As my gut churned, I could see the tears welling up in her eyes and I knew I was destined for a doosey. My mind was spinning with worst case scenarios about what could be going on in her life, hoping that reality would soften the blow of my imagination. My thoughts were interrupted with my BFF saying, “It’s really hard for me to tell you this because I love you so much...” Wait, this wasn’t about her? It’s about ME? I can’t handle any more bad news! My life already felt like one calamity followed by the next. In fact, there hadn’t been enough space between the sucker punches to shake it off, catch my breath and resume fighting position. I was getting pummeled; staggering through life and clinging to the ropes just trying to stay in the ring.
“Where were you on New Year’s Eve?” she continued. Huh? At this point my heart felt like a ticking time bomb and I couldn’t even remember what I did yesterday. How was I to have the wherewithal to process 7 months back through my mental calendar? She was stalling and I wanted to throw up. “I dunno. Why?” I asked with a facade of calm as if I had the patience to wait any longer for the bomb that was sure to shatter me to smithereens. Despite my apparent composure, my insides were already running around in hysteria through Union Square Park. “I love you so much” she reminded me “and I don’t know if it’s even true, but I heard something about your EX that I think you deserve to know.”
My body already knew how to respond before receiving its final blow. It went numb with shock in order to protect me from the immeasurable pain I was about to endure. She continued, “I heard that your EX cheated on you while he was performing at a New Year’s Eve gig in Palm Springs”. Ah yes... and now the mental calendar flipped back 7 months to remind me that we were, in fact, bringing in the New Year apart. New Year’s Eve events are big money makers for dancers so he snagged a job and I hung out with friends. Wow, 7 months ago? My marriage was a lie for 7 months? And it took him 7 months to finally get the balls to realize that “married life is not for him”! And how did the rumor mill miraculously circumvent my ears and find it’s way to my BFF when we run in completely different circles? And how many of my “friends” knew about this and conspired with my EX to maintain his little secret? Was I the laughing stock of LA?

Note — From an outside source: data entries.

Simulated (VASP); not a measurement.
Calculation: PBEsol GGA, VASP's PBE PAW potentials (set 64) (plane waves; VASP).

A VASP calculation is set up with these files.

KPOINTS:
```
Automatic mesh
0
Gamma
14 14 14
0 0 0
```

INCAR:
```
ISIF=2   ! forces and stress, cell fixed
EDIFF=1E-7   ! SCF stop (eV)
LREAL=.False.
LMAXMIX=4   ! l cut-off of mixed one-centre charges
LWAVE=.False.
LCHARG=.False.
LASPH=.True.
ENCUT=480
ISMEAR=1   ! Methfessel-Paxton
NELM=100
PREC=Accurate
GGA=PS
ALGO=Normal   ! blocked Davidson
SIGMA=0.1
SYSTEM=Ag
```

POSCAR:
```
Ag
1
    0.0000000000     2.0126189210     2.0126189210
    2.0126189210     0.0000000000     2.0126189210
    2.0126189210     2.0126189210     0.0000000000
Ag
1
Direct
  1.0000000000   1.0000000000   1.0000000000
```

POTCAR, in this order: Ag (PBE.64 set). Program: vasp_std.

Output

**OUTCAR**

And, if it’s really true that he cheated on me, how did he have the audacity to crawl into bed with me the next day, kiss me and tell me how much he loved me ? And how did he continue making love to me? And how did he continue our married life engulfed in that BIG FAT LIE? And wait! Was he having a full-on affair for the last 7 months and I was THAT STUPID that I didn’t even realize it? How could I be SO DUMB?
“Does that seem possible?” my BFF asked me. Perplexed, I said “No”. The weird thing is that, lying wasn’t even part of my EX’s character. But, with the way my life was heading, I wouldn’t be surprised if it continued to play out like a 20/20 investigation about a man that had a wife in LA and a secret family stashed in Palm Springs; complete with a wife, 2 kids, a dog and a white picket fence. Control of my own reality was eluding me. “I’ma call him right now and ask, though”.
With resolute calmness I dialed my EX, remembering how we had always insisted on a relationship based on openness and honesty. We insisted that, if we ever felt an irresistible urge to be with someone else, we would discuss it; not act on it. More importantly, we insisted on working hard to never let our marriage even get to that point. For 8 years we had dealt with each other so lovingly and respectfully. Of course, as in any relationship, we had disagreements, misunderstandings, miscommunication and tears. But I never doubted the honesty that existed between the two of us.
My EX sounded excited to hear from me as he picked up the other line and said “Hello” in his usual upbeat tone.